Happy New Year to synthesists everywhere! Looking back at the last year, I see that for a while I've been focusing almost exclusively on gear. That was not really my intent. I'll let you in on a little secret: One of the reasons I created this blog was to use it, in a sense, as my own notebook; a lot of the things that I post are things that I want to be able to refer back to myself. For instance, since I did the detailed description of the MOTM-650 MIDI-to-CV interface back in 2010, I've referred back to it several times when I needed to sort out some parameter or other.
However, I'm not doing this just for myself. If I was, I'd just keep a notes file on my computer, and not bother with a blog. My New Year's resolution, in regard to Sequence 15, is to share thoughts of all sorts with regard to synthesis and electronic music. Just blogging about gear is too limiting, and accounts for the dearth of posts.

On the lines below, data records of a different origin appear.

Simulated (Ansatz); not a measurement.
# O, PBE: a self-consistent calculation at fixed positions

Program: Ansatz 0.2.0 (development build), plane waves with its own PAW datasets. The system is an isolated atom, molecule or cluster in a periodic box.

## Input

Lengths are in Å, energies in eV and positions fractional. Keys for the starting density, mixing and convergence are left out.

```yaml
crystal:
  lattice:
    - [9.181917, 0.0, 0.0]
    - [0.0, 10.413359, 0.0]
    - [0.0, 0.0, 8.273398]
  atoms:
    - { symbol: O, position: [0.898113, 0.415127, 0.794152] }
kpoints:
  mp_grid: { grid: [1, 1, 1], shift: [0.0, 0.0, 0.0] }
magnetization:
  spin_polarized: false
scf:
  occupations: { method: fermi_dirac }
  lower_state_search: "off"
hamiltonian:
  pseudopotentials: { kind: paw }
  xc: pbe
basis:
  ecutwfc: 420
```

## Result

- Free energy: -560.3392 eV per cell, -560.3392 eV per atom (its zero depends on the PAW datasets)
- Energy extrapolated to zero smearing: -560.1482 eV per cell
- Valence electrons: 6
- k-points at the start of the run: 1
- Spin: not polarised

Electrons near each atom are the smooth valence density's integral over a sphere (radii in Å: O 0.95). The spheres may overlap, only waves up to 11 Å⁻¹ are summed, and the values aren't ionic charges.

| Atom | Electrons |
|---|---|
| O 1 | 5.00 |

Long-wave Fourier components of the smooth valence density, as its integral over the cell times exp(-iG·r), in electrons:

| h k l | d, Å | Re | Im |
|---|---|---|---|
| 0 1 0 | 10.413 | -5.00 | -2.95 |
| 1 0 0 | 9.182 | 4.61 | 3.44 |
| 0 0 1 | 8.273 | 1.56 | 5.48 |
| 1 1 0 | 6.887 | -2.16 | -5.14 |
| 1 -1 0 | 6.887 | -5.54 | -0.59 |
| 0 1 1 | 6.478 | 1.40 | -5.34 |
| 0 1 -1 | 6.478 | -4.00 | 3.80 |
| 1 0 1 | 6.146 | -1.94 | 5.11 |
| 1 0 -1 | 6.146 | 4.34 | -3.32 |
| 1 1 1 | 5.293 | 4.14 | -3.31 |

So here goes... In the ongoing discussion about the differences in the user community between modular synth performers who prefer the Eurorack format, and the performers who prefer the "5U" formats (MOTM, Dotcom, and Modcan-A), one thing that's often debated is the style of panel graphics commonly seen on Eurorack modules, versus the usual style of 5U modules. Let's compare: Here is a (rather murky) photo of my Encore Universal Event Generator:
By comparison, here, from Analogue Haven's Web site, is a photo of the Makenoise Maths:
The Encore UEG clearly maintains the tradition of the vintage Moog modulars: white graphics on a flat back background, and controls in neat rows and columns. (Further, it follows the MOTM format convention of putting the I/O jacks at the bottom, although it doesn't really conform to the whole MOTM standard grid due to the large number of knobs.) All the controls and jacks are labeled in a clean font, and the panel has index marks for the knobs. Line graphics are used to indicate associations between controls. Most MOTM, Dotcom, and Modcan-A format modules follow this pattern; in the world of 5U, Modcan's B-series modules (which are MOTM format) are considered a bit radical for having black graphics on a white background. There have been a few other makers of large-format panels who have used colored text and line graphics, but even they tend to stick to the black background and standard fonts.
Now let's compare with the Maths. White background with a red border around the edge of the panel. (And that's considered conservative in Euro-land.) Zig-zaggy graphics that show the flow of signal through the module. There's four input jacks; they are at the top of the module, and you have to read the manual to realize that they are the four jacks pointed at by the small arrows. Knobs and jacks scattered hither and yon, although the panel is symmetrical. (It has two processing channels; the two outside ones do basically the same thing, and the same goes for the two inside ones.) Functions of some of the jacks are indicated only by the signal flow graphics. You have to look rather closely to see the little math operator symbols that label some of the controls. The knobs don't have any indexing, and there are two illuminated pushbutton switches whose purpose is not indicated at all. And I don't know where the hell Makenoise came up with that font; maybe they made it themselves.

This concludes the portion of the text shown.